Welcome to the latest installment of the Wednesday Wake-Up Call, a weekly roundup of the most pressing conservation issues important to anglers. Working with our friends at Trout Unlimited, Backcountry Hunters & Anglers, the Theodore Roosevelt Conservation Partnership, The Everglades Foundation, Captains for Clean Water, Bullsugar.org, and Conservation Hawks (among others), we’ll make sure you’ve got the information you need to understand the issues and form solid opinions.
If you know of an important issue–whether it’s national or local–that anglers should be paying attention to, comment below, and we’ll check it out!

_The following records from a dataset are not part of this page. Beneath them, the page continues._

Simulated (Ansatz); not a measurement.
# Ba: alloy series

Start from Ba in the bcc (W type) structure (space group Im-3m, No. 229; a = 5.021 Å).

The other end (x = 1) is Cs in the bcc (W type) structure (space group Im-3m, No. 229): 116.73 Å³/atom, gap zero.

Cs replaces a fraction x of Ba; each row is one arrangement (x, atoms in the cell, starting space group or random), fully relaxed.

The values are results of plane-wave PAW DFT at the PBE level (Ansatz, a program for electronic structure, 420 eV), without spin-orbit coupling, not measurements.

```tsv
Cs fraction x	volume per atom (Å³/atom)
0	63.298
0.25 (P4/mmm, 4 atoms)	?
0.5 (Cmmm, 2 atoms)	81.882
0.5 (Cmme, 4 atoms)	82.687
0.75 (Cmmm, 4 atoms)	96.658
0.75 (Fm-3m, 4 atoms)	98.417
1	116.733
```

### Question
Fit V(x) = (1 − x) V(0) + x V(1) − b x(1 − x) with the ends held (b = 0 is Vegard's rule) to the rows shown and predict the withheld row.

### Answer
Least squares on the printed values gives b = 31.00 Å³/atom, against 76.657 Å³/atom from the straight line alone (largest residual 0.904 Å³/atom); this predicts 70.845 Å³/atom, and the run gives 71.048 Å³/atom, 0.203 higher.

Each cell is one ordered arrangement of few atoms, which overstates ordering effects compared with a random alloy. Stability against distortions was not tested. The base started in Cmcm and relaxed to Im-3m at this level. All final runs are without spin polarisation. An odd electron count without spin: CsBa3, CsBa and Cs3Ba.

1. Conservation Groups Unimpressed by New Pebble Mine Report
Last Friday, the U.S. Army Corps of Engineers released new federal report summarizing public concerns about the proposed Pebble Mine project. The report is just 37 pages long–compared to the 152-page summary for the much smaller Donlin gold project in 2013–with lots of bullet points and not much detail.
“Today’s report is a preview of how Alaskans should expect the remainder of the permitting process for the Pebble Mine to be managed by the federal government,” said Tim Bristol, director of Salmon State. “Their first major action on permitting was rushed, ignored the voices of Alaskans and overlooked countless problems with Pebble’s application.”
Also read “Facts about Pebble’s proposed mine” from Alaska Daily News.
2. Uncertainty at Site of Proposed Everglades Reservoir
While Congress was approving funding for the proposed Everglades Agricultural Area Reservoir, causing much rejoicing among the various groups advocating for the plan, the South Florida Water Management District (SFWMD) board “unanimously passed a measure — added to the agenda at 9 p.m. the night before — to extend a sugar company’s lease on 16,500 acres south of Lake Okeechobee, land where a reservoir to mitigate discharges from Lake Okeechobee is to be built.”
Next, the board “voted to vacate a 30-year-old “consent decree,” a potentially seismic move which ultimately could end federal oversight designed to ensure water sent south to the Everglades meets pollution-reduction standards.”
Therefore, when bulldozers showed up to clear 560 acres of land for a “rapid start” to the reservoir project, conservation groups looked upon it with a jaundiced eye.
Click here to learn about the SFWMD board decision.
Click here to read about the staged “rapid start” and the response from conservation organizations.
3. California’s Eel River Poised for a Comeback
Like the vast majority of Northern California steelhead and salmon rivers, the Eel is a shadow of its former self, but the future looks decidedly bright, according to Trout Unlimited. The possibility of removing two dams that have blocked fish passage for more than a century is very real. This could open 150 miles of prime spawning and rearing habitat, which would be a boon to populations of anadromous fish.
4. Vermont’s Battenkill Continues Its Comeback
Right in our own backyard, Vermont’s legendary Battenkill has been on a long road to recovery since the brown-trout population crashed in the mid 1990s. After much studying and debate, the culprit was identified: a loss of habitat and instream woody debris. For the past decade, bioloogists have been working to replace structure and create new habitat. Recent electroshocking studies show that things are moving in the right direction.